What is faster when looking in lists of strings? "In" or "index"?

Question

Hello!

I have a bunch of lists of strings and I need to know if an string is in any of them so I have to look for the string in the first list, if not found, in the second, if not found, in the third... and so on.

My question is: What is faster?

if (string in stringList1):
    return True
else:
    if (string in stringList2):
        return True
    # ... #

and so on or using the index() function inside a try / except block?

try:
    return stringList1.index(string) >= 0
except:
    try:
        return stringList2.index(string) >= 0
    except:
       # ... #

I know the "in" is linear and that usually the python recommendations are "better say sorry than ask for permission" (meaning the second approach would be better) but I'd like to know the opinion of someone more qualified :)

Thank you!

Answer 1

1. in is the correct way to determine whether something is or is not in a container. Don't worry about speed microoptimization until you have tested your app, found it to be slow, profiled, and found what's causing it. At that point, optimize by testing (the timeit module can be good for this), not by taking the words of internet weirdos.

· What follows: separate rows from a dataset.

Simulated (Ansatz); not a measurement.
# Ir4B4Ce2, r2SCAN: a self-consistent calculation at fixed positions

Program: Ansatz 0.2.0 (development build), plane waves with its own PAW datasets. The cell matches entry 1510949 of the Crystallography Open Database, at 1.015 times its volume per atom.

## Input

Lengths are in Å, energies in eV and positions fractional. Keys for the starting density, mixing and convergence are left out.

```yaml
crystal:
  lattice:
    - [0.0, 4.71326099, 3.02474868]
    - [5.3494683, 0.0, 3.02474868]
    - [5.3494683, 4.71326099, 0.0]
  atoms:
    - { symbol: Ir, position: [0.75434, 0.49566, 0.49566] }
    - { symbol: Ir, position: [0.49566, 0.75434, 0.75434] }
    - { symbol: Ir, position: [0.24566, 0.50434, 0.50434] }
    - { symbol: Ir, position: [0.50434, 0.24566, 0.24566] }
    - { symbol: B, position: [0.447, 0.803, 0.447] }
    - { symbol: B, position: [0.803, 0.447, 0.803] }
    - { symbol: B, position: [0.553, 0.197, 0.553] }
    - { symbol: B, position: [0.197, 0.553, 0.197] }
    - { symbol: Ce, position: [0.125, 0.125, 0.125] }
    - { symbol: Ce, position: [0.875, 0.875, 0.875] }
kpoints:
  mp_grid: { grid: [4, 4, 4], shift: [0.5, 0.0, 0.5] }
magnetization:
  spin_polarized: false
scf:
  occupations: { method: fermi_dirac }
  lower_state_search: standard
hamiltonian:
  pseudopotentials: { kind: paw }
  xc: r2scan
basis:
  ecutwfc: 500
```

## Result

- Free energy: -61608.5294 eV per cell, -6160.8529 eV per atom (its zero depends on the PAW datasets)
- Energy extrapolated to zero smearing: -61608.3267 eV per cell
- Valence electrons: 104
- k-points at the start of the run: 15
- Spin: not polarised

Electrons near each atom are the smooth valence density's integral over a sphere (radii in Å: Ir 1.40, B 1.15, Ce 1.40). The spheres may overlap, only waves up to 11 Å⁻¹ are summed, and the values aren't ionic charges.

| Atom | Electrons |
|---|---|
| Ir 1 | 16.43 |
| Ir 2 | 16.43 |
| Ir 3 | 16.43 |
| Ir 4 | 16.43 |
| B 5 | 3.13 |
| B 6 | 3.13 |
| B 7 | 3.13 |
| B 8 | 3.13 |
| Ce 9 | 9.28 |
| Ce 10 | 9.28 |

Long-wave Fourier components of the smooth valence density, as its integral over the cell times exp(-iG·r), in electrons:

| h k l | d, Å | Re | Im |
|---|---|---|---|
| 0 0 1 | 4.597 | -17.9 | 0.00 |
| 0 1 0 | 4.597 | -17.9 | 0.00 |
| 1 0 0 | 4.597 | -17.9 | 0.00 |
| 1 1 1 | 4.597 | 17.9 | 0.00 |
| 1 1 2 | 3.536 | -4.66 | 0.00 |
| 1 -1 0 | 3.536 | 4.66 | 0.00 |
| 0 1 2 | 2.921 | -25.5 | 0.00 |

   If you are doing lots of containment checks you probably want to use a set instead of a sequence; sets have O(1) lookup. If this is not suitable to your problem, you might want to use a list and the bisect module, which still offers algorithmic performance benefits over the O(n) sequence operations.

2. There's a chance what you really mean if any(string in s for s in iterable_of_string_lists) or if string in string_list_1 or string in string_list_2. Nesting ifs is not quite the nicest way to do an operation like you show.

3. Never ever ever use a bare except:. Always catch a specific exception, in this case except ValueError. Using except: will catch and ignore all kinds of exceptions you don't intend, like a KeyboardInterrupt if the user tries to exit your app or a NameError if you have a typo.